There’s valuable advice touted by the Thinking Writer about the importance of networks and support groups for writers.
I was discussing this very subject with a classmate last night. I’m fortunate to have discovered a group of writers who meet on a regular basis in my home town. It is a safe, but constructive, environment in which to discuss each other’s work. This analysis is hugely beneficial to the development of my critical faculties in regards to my own writing. The meetings also serve as an essential social contact.
Writing is a lonely career. It fosters introspection and independence. This is head-wrecking after a period of time, and it’s important to emerge, blinking, from the imagined worlds that consume us. While any kind of social event is helpful, it’s wonderful to discuss with fellow scribes the kind of subjects that writers obsess about: films, books, plays, porn, and the best place to buy coffee.
One of the nicest aspects of taking the MA in screenwriting was being part of a group in which everyone understood each other’s creative trials and tribulations. Now that classes are over I miss that interaction. Once I hand in my final draft in September I’m on my own again.

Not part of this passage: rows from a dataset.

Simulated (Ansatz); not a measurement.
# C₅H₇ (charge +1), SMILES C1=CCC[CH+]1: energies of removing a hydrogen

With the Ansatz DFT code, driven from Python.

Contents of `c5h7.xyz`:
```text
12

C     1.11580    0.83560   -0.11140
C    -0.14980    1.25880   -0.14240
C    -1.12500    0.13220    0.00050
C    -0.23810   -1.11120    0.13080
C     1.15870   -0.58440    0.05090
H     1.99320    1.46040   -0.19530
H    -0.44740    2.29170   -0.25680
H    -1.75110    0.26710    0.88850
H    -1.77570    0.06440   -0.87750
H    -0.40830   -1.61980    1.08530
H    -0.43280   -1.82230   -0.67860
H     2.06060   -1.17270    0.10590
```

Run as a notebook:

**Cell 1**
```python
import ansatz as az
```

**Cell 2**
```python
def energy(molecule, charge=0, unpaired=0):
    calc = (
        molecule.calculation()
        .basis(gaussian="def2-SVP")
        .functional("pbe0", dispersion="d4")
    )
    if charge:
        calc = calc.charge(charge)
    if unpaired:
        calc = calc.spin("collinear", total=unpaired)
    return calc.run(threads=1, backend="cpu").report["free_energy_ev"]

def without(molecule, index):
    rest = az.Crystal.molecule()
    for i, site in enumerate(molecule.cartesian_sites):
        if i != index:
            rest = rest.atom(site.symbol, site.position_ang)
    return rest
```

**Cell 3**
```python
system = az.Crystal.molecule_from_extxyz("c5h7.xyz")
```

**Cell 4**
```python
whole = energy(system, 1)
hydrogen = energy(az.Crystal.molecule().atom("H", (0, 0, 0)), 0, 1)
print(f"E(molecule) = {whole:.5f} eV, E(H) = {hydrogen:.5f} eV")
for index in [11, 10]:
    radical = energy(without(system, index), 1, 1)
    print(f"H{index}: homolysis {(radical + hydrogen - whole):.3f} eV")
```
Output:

Except, thankfully, I’m not. Now, I have a community of like-minded people to turn to when I need advice, and criticism of my work. I’m sure I would view the coming autumn with more trepidation if this was not the case.
It’s hard to stay motivated when you’re working on your own with nebulous deadlines that can be moved depending on your whim and/or level of procrastination. Anything that helps to keep you on track is damn useful. Plus the enthusiasm and support of fellow writer is inspiring. And there’s there’s the plain and pleasant fact that we can sit around afterwards in a pub and enjoy a drink together and discuss our interests.
This is a lifeline that writers need. Maybe some people can do without it, but I suspect that I might end up like Jack Torrance from The Shining if I was on my own all the time. It’s best for Martin if that eventuality can be avoided.